- 3 years ago
- Wedding: January 1994
First, I’d like to thank the Bee for bee-ing (being) there for me. You’ve helped me when I was planning my elopement. You’ve given me input on my post-elopement party ideas. And I’ve come to think of this site as a ‘wives-club’ since I’ve gotten married.
I could really use some advice on a friendship I’ve had since I was 14 years old and we both met at a very difficult time in one anothers lives. She and I were very close for many years. However, I’ve felt it difficult to relate to her because she has never really grown up. She has been really sheltered by her parents, has never really paid her own bills, doesn’t know about budgeting, grocerie shopping, etc. She is in her 30’s now. And I just can’t relate to her. On top of this, she has a drinking and prescription drug problem, and has been in trouble with the law because of this (even has done some jail time). She recently was award some money due to an insurance claim, and plans to get a boob job (though she still lives at home with her parents, who have taken care of EVERYTHING for her).

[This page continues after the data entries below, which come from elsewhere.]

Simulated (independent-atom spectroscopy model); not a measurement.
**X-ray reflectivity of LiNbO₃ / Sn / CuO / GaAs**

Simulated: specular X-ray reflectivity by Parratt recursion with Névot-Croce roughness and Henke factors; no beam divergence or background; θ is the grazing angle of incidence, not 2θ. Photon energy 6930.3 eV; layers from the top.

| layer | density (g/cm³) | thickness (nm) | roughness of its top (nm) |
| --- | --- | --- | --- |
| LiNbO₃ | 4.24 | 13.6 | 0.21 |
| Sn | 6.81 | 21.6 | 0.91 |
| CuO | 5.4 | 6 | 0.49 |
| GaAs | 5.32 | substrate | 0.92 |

For a long time I walked around eggshells with her in regards to these issues. Eventually, enough was enough. And I have been honest with her about my feelings. I eel like she does not have the maturity to have an adult conversation about anything really. She is quick to essentially say I am mean for being forward with her (which takes the focus off of her and puts it onto me).
As I have addressed my concerns with her for several years now and nothing has changed. I know I can’t make her change. And it makes me really sad we can’t seem to have a friendship because she just doesn’t seem to be able to get her shit together, and just doesn’t understand where I am coming from. I have a lot of friends, and I don’t seem to have problems with anyone else. Maybe it is because I spend a lot of time around opinionated people who have their lives together?
I just feel like over the years, this friend of mine has become a frenemy. She is very competitive in nature, braggart, etc. It has affected our friendship. And they way she is living her life and her values are almost completely opposite of mine.
Of course she responded by saying something mean to me, saying she was ‘calling me out on my shit’ (my shit being, her being ‘offended’ by something I said. Of which, I think was really a misunderstanding on her part.)
I recently told her ‘I love you like a sister. With that said, I don’t believe we can be friends.’
DidI do the right thing in telling her that is what I am worried about.